How to Effectively Communicate Your Security and Compliance Story to Prospective Clients and Business Partners

I read an article last week about Wal-Mart forcing some of their vendors off Amazon’s cloud.

Wal-Mart has an incredible amount of leverage over their vendors so my guess is that most SaaS providers probably went along with Wal-Mart’s request.

This type of thing isn’t uncommon in the world of vendor management. I have personally worked with high-growth companies and service providers who land a “dream” client, but, to move forward with business arrangements, have to change business processes or spend hundreds of thousands of dollars on security and compliance initiatives.

Most times these investments in security upgrades are well deserved (and sometimes not). Moreover, these companies are probably being audited for the first time and being asked for things like SOC 2 or ISO 27001 reports.

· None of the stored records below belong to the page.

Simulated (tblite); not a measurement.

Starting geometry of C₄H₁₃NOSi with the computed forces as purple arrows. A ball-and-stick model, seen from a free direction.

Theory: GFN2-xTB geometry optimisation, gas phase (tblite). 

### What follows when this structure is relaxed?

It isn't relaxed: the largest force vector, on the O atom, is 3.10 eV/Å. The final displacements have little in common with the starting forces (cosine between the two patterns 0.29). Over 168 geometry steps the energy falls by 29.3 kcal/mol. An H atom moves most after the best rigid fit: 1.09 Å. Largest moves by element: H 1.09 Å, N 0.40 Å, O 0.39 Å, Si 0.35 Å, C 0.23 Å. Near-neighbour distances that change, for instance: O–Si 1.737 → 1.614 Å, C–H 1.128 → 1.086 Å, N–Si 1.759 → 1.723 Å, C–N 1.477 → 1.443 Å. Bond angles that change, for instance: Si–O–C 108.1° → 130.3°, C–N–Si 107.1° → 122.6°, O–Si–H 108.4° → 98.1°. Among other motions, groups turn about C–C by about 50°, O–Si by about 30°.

If you think a customer audit is in your future, here are a few things to consider:

5 Tips for Communicating with Prospects

  1. Complete and document an internal audit before anyone ever asks for it. This can be a simple checklist based on ISO 27001. If you have gaps, try to close them. If you can’t close gaps, prepare a statement for prospective customers and business partners in advance.
  2. Prepare and document an internal security evaluation report. One mechanism to effectively disclose your security posture to prospective clients and business partners is via an internally prepared report. This report can be modeled after any popular security framework, and provides context for effective conversations with prospects.
  3. Identify and document solutions in advance. Instead of waiting until the last minute to resolve issues, initiate relationships with potential technology vendors. Understand the timeline and cost to implement their product. Avoid the last-minute rush-to-compliance that costs your organization a lot of money. This also gives your clients assurance that you have begun the vendor selection process.
  4. Start building security and compliance initiatives into your project road-map and budget. While security and compliance are often an after-thought to developing and selling a great product, they shouldn’t be ignored. If you build security and compliance projects (even little ones, like writing policy) into a business-as-usual approach it makes the coming audit far less painful. It is also a great thing to be able to communicate to clients.
  5. Understand your client’s pain-points and specifically address them. Sometimes compliance isn’t all or nothing. There may be a specific item of concern for you to address. This may be the way you transfer or store data, or it may be your HR policies. Ask prospective clients specifically what they care about and do a great job communicating what you are doing to alleviate their concern. Often, this is enough to avoid further customer audits.